Friday, April 15, 2011

Much ado about nothing


Last night, ace UFO researcher Richard Dolan was on Coast-to-Coast AM.  Good thing, too.
There's been a fair amount of news lately about documents released by the FBI on their public website, "The Vault."  Allegedly, these papers reveal that an alien spacecraft did crash in Roswell, New Mexico in 1947 and that the bodies of the crew were indeed recovered.  In addition to this strong assertion, there are likewise files on other notable UFO cases.  Thankfully, Dolan was able to point out that none of this is really new.
Because it isn't.  Noted UFO researcher Bruce Maccabee first looked at the former mentioned FBI memo back in the 1970s, obtaining it through FOIA.  In other words, this document that has been making news has been readily available to the public for about 30 years.  Plus, it appears not to refer to Roswell, but rather another supposed UFO crash in Aztec, New Mexico in 1948.  Most critical of all, there is significant doubt as to the authenticity of the document itself.  For more discussion around that, please see Dolan's After Disclosure site.  It's worth your time to do so.

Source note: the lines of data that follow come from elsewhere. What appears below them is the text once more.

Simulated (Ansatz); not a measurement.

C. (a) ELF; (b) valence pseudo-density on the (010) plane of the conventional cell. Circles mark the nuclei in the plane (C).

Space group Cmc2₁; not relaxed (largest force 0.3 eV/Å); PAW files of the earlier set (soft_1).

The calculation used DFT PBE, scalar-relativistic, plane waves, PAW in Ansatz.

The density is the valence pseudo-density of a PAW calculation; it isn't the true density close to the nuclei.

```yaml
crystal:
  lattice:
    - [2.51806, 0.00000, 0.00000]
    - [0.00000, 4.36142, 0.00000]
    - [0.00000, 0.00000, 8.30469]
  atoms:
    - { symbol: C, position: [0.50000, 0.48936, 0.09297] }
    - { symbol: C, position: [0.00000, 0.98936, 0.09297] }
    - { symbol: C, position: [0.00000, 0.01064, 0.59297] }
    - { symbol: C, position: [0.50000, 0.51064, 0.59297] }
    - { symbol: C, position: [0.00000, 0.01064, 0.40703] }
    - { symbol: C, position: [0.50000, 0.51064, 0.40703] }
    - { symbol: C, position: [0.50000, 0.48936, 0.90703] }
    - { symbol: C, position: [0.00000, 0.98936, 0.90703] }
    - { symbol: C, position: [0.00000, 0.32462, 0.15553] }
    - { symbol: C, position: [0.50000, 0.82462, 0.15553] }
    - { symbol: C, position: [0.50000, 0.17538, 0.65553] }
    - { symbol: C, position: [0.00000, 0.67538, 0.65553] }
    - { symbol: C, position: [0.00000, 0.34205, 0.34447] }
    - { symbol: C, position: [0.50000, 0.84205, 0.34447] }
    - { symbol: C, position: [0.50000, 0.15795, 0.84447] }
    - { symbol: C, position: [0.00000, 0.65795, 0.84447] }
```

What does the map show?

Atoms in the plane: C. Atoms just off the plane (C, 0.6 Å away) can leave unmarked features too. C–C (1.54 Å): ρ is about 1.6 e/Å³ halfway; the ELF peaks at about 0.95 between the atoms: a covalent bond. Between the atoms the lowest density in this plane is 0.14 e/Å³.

This is why I'm no longer excited by seeing UFO-related news headlines.  If it's a video or a photo, it can be easily faked by today's software.  If it's a supposed "disclosure document" or other so-called "smoking gun," it's likely to have been passionately pounced upon by a denizen of Above Top Secret.com (not that I have anything at all against that site) before being properly vetted and authenticated.  Don't get me wrong, I believe that there are ample amounts of government documents that point towards the cover-up of alien visitation.  Those documents have been obtained and thoroughly investigated by men such as Timothy Good, Stanton Friedman, and of course, Richard Dolan.  In the end, it will be these folks who provide the smoking gun.  They have already, if you ask me.  And in the end, it will be these folks who will are vindicated for all of their hard work.

Related, Dolan put forth an interesting theory during his C2C interview.  He postulates that there could be an entire "breakaway civilization" of shadowy, government operatives who utilize advanced technology to live off-world or deep underground.  In fact, Whitley Strieber offered that Gary McKinnon, the British hacker who broke into Defense Department computers in search of UFO evidence, is said to have seen entire lists of military personnel that are currently living on other planets.  Allegations of this sort have been around for a while (see the ending of Close Encounters of the Third Kind), but they seem to be moving from whispered lore towards something perhaps provable.  Time will tell.